Irish football legend and country's record goalscorer Robbie Keane to hang up boots after captaining team for decade
Robbie Keane, unlike his near namesake, enjoyed good relations with McCarthy in the latter's first spell in charge of the national side. He was one of their stars at the 2002 World Cup
Dublin: Irish football legend Robbie Keane brought the curtain down on over two decades as a player on Wednesday saying his career had exceeded all his hopes when he was a "football-mad boy growing up in Dublin".
The 38-year-old — his country's record goalscorer on 68 well clear of Niall Quinn who is next with 21 — is to focus on his new duties as assistant manager to new Ireland handler Mick McCarthy.

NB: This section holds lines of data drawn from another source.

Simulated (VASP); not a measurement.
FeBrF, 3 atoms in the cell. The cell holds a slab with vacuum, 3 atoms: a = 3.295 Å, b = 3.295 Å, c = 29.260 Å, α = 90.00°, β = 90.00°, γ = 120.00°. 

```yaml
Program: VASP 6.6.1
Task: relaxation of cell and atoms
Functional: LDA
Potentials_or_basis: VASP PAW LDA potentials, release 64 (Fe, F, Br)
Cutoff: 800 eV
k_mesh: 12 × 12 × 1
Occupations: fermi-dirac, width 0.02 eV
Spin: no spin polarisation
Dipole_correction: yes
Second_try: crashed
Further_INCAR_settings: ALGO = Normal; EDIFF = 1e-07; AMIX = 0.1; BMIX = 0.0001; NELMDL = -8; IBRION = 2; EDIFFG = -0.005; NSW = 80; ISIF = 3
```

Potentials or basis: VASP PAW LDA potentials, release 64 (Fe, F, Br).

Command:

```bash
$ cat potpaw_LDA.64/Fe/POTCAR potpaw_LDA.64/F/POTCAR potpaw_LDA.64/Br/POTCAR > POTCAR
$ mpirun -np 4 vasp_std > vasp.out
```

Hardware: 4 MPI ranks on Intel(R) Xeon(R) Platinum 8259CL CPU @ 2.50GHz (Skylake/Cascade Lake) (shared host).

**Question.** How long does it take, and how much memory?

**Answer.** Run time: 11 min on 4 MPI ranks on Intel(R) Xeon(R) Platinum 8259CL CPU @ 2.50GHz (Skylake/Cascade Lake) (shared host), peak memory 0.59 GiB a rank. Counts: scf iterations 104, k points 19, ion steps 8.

Keane, who replaces Roy Keane (no relation) in the role after the latter and manager Martin O'Neill were fired last week, captained Ireland for a decade. "Today, after 23 wonderful years, I am formally announcing my retirement as a professional footballer," Keane said in a statement.
"From Crumlin United around the world to the likes of Milan, London and Los Angeles, I could never have imagined the path my football life would take. It has exceeded all the hopes I had as a football-mad boy growing up in Dublin," he added.
Keane, unlike his near namesake, enjoyed good relations with McCarthy in the latter's first spell in charge of the national side. He was one of their stars at the 2002 World Cup — which infamously saw their one world class player Roy Keane sent home after launching a tirade of abuse at McCarthy — where the Irish went out on penalties in the last 16 to Spain.
Keane also enjoyed a highly successful, if peripatetic, club career which ended with a period as player/manager at Indian outfit ATK, in the season that finished in March.
In all, Keane scored 126 goals in 349 Premier League matches, 91 of them for Tottenham Hotspur, although he also had spells with Coventry, Leeds United and Liverpool in the elite league.
"Leaving home at 15 years of age to pursue my professional career in England seems a lifetime ago now," said Keane, adding, "I was a street footballer full of hope armed with huge ambitions and a determination to succeed. All I needed was that one chance."
Keane had especially warm words for his long service to his country on the pitch — winning 146 caps and aside from the 2002 World Cup appearing also in two European Championships.
"Playing and captaining my country has been the highlight of my career," said Keane.
"I enjoyed every moment of the most incredible journey with the Ireland team over an 18-year period and as I have said many times before, words cannot express how proud I am to be Irish," he added.